To reduce fluctuation of random sampling effect especially at bootstrap phase, N-step reward (discounted summation) are useful. By expanding Bellman equation, a N-step target of Q function becomes \(\sum _{k=0}^{N-1} \gamma ^k r_{t+k} + \gamma ^N \max _{a} Q(s_{t+N},a)\).
According to W. Fedus et al., N-step reward can utilize larger buffer more effectively. Even though theoretically N-step reward, which is based on a policy at exploration, is not justified for off-policy, it still works better.
You can create N-step version replay buffer by specifying Nstep
parameter at constructors of ReplayBuffer
or
PrioritizedReplayBuffer
. Without modification of its environment,
cpprb summarizes N-step rewards and slides “next” values like next_obs
.
Nstep
parameter is a dict
with keys of "size"
, "rew"
,
"gamma"
, and "next"
. Nstep["size"]
is a N-step size and 1-step
is identical with ordinary replay buffer (but
inefficient). Nstep["rew"]
, whose type is str
or array-like of
str
, specifies the (set of) reward(s). Nstep["gamma"]
is a
discount factor for reward summation. Nstep["next"]
, whose type is
str
or array like of str
, specifies the (set of) next type
value(s), then sample
method returns (i+N)-th value instead of
(i+1)-th one.
sample
also replaces "done"
with N-step version.
cpprb v10 no longer returns \(\gamma ^{N-1}\) since users can always multiply fixed \(\gamma ^N\).
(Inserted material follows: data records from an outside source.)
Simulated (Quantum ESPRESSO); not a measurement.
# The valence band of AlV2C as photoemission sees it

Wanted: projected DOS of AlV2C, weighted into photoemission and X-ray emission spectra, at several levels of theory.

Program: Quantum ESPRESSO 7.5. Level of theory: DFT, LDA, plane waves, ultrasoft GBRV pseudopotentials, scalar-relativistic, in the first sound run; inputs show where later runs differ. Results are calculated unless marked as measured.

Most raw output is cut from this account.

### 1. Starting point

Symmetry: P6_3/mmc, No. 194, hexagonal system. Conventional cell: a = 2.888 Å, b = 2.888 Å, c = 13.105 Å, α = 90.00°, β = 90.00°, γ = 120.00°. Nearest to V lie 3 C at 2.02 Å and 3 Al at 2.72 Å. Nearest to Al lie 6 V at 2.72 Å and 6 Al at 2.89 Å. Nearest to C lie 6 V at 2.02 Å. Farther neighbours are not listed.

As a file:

Since N-step buffer temporary store the values into local storage, you
need to call on_episode_end
member function at the end of the every
episode end to flush into main storage properly.
Parameters | Type | Description |
---|---|---|
size |
int |
Nstep size |
rew |
str or array-like of str |
Nstep reward |
gamma |
float |
Discount factor |
next |
str or array-like of str |
Next items (e.g. next_obs) |
Return Value | Replace: From \(\to\) To |
---|---|
Next items (e.g. next_obs) | \(s_{t+1} \to s_{t+N}\) |
rew |
\(r_t \to \sum _{n=0}^{N-1} \gamma ^n r_{t+n}\) |
done |
\(d_t \to 1-\prod _{n=0}^{N-1} (1-d_{t+n})\) |
import numpy as np
from cpprb import ReplayBuffer
nstep = 4
gamma = 0.99
discounts = gamma ** nstep
rb = ReplayBuffer(32,{'obs': {"shape": (4,4)},
'act': {"shape": 3},
'rew': {},
'next_obs': {"shape": (4,4)},
'done': {}},
Nstep={"size": nstep,
"gamma": gamma,
"rew": "rew",
"next": "next_obs"})
for i in range(100):
done = 1.0 if i%10 == 9 else 0.0
rb.add(obs=np.zeros((4,4)),
act=np.ones((3)),
rew=1.0,
next_obs=np.zeros((4,4)),
done=0.0)
if done:
rb.on_episode_end()
sample = rb.sample(16)
nstep_target = sample["rew"] + (1-sample["done"]) * discounts * Q(sample["next_obs"]).max(axis=1)
This N-step feature assumes sequential transitions in a trajectory (episode) are stored sequentially. If you utilize distributed agent configuration, you must add a single episode simultaneously.